Marking Systems, Inc. v. Interwest Film Corp.

CROCKETT, Justice

(concurring in the result):

The complaint in this case under its First Claim, Count One, alleges and seeks recovery upon the promissory note of March 14, 1973; and under Count Two, alleges the signing of the guaranty by the defendants and seeks recovery therefor. It appears to be without dispute that the bank originally loaned $100,000 in reliance on that guaranty. However, it also appears without dispute that the defendants revoked the guarantee, as permitted by its terms, in October of 1972; and thus prior to the execution of the note upon which this lawsuit is based.

On the defendants’ Motions for Summary Judgment the court made “findings.” It is realized that the court does not properly make findings on a Motion for Summary Judgment. But it is assumed that the court must have meant that its recitals appeared to be the undisputed facts. The “findings” included this:

6. That the renewal of the obligation by the new notes subsequent to the date of revocation of the Guaranty constituted new contracts and new obligations. [Emphasis added.]
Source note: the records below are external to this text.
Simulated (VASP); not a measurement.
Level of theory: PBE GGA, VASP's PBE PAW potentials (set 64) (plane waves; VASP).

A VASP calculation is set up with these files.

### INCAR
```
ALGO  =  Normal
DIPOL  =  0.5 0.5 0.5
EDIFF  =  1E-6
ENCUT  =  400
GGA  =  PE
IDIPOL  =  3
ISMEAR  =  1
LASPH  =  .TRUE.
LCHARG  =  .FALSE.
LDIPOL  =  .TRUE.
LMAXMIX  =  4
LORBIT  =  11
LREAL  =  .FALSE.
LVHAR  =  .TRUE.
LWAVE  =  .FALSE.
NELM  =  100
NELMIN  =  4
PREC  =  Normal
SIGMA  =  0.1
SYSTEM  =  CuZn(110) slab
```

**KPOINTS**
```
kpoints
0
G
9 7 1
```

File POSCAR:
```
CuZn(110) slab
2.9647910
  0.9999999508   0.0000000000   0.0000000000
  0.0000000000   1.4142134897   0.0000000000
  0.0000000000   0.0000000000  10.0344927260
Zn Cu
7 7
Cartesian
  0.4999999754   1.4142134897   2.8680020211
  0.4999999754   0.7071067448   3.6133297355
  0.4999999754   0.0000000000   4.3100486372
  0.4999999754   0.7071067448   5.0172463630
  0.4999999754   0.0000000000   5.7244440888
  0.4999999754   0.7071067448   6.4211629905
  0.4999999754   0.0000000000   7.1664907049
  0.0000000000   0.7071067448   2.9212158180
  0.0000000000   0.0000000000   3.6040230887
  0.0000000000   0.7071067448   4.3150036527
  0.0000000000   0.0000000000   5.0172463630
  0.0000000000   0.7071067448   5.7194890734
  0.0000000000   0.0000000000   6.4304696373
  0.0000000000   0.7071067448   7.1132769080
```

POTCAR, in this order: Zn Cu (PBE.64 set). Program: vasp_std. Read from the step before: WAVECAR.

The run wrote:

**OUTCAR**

That, of course, is but a statement of a conclusion of law.

I assume it to be a fact that the $100,000 which was advanced by the bank has never been repaid. If so, the “finding” number 6 would be justified only if it appeared that there was an agreement between the lender (First Security) and the borrower (Inter-west Film) to the effect that the prior note was satisfied and a new obligation entered into.

The burden of the defendants’ argument as stated in Point 1 of their brief is that “the lower court correctly held that the renewal note signed subsequent to the revocation of the guaranty and without the consent of or notice to the guarantors (defendants) constituted a new obligation.” In support thereof, they stress the language of the guaranty that it was only to “ . remain in full force and effect until such time as the Bank shall receive notice in writing of the revocation . . . .” They cite authorities to the effect that as guarantors they are entitled to strict construction of the law and of the contract against the Bank (who furnished the Guaranty form) and in defendants’ favor.1 They argue that because of that principle, a guarantor is at least entitled to notice of any substantial change that extends his risk or otherwise increases his burden under the guaranty.2 And they insist that the Bank did so without notice to them and without their consent.

To be weighed against the foregoing is the argument of the plaintiff which stresses the other provision of the guaranty that it applies to “all renewals, extensions of time, or modifications . . . ” of any debt owed the bank prior to revocation of the guaranty. It should be noted that if there is any inconsistency in the provisions thus relied on by the disputants, the defendants are entitled to the benefit of the one which favors them and allows them to rid themselves of the personal guaranty by revocation at any time.

In the deposition of Mr. George Caine, Vice President of the Bank, there is some talk about reliance or non-reliance on the personal guaranties of Defendants in further extensions of credit, and also of oral statements concerning a six-month limita*180tion on the personal guaranty (which I note that I do not regard as proof of the fact).

Consequent to what has been said above, it is my opinion that there is an issue of fact as to whether the subsequent notes given in connection with this matter are in fact but renewals of the same obligation, as the plaintiff contends, or whether there was in fact a new agreement in lieu thereof as contended by the defendants, and as determined by the trial court. It is, therefore, my opinion that the summary judgment for the defendants was improper and that the case should be remanded for further proceedings.

. Pergament v. Herrick Credit Corp., 200 N.Y.S.2d 535 (Sup.1960).

. In re Ore Ida Potato Products v. United Pacific Insurance Co., 87 Idaho 185, 392 P.2d 191 (1964); 74 A.L.R.2d 734 (1960).